My father was injured and so were his closest workers. As one worker gave the account, he said "when we reached to the spot and were looking for your father, we saw a body full of blood. The head and face was so bloody that we thought that your father's body got separated from his head and one of the guys started screaming LOOK FOR THE HEAD LOOK FOR THE HEAD!"

Before we could get in touch with my father, people started pouring in our house. All worried. All waiting for the news. Prayers were answered and myf ather survived the second attempt on his life. But those four hours before the phone call from dad were the most difficult moments of my life. My mom crying, my brothers crying.

"I am okay son. I am okay. I am perfectly fine. I will talk to you later, right now I am going to an undisclosed location to rest. I will call you in a while again."

I will never forget that one month full of election excitement and then full of bloody depression. The memory still haunts me! Haunts me every second of my life, yet I can do nothing. You cannot even imagine!!!

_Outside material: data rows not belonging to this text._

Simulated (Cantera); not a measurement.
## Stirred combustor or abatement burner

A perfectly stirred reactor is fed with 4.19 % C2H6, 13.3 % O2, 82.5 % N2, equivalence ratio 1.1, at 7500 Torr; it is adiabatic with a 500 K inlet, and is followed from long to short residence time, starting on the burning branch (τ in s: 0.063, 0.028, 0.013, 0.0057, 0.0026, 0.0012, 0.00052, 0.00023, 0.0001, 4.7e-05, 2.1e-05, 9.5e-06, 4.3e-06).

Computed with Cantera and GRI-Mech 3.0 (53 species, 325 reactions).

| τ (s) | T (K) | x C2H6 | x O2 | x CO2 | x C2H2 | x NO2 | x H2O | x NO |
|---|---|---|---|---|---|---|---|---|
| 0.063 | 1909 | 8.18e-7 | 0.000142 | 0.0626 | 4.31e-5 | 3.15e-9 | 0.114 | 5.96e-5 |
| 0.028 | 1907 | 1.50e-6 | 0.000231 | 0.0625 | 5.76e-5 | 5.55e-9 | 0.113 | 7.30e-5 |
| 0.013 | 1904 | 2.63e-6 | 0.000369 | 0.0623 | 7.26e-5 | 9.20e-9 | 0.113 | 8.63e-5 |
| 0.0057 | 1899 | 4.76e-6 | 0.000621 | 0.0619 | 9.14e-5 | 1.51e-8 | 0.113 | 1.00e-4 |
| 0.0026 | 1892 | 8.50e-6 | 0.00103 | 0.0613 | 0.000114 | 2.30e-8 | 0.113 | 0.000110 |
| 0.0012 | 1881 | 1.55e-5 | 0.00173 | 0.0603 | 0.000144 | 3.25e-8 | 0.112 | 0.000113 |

When I say I HAVE SEEN THINGS AND I HAVE EXPERIENCED THINGS, I am not lying. All this changed me. Made me stronger, harder and WIERDER. I may have a friendly mask on me but I am different from inside.

Monday, August 3, 2009

The same Moon!

Sometimes, a random surge of philosophy races through yor mind and it just doesn't make sense. Well, for me this is quite often. But all this made sense to me after a while and may not make sense to you since it was something hidden deep in my heart and I had to let it out somehow so it came out in a concealed coded message! Think deeply over the following:


It is funny how some people think this moon is such a romantic object. I thought so too and had so many romantic nights just sitting under it and staring at it.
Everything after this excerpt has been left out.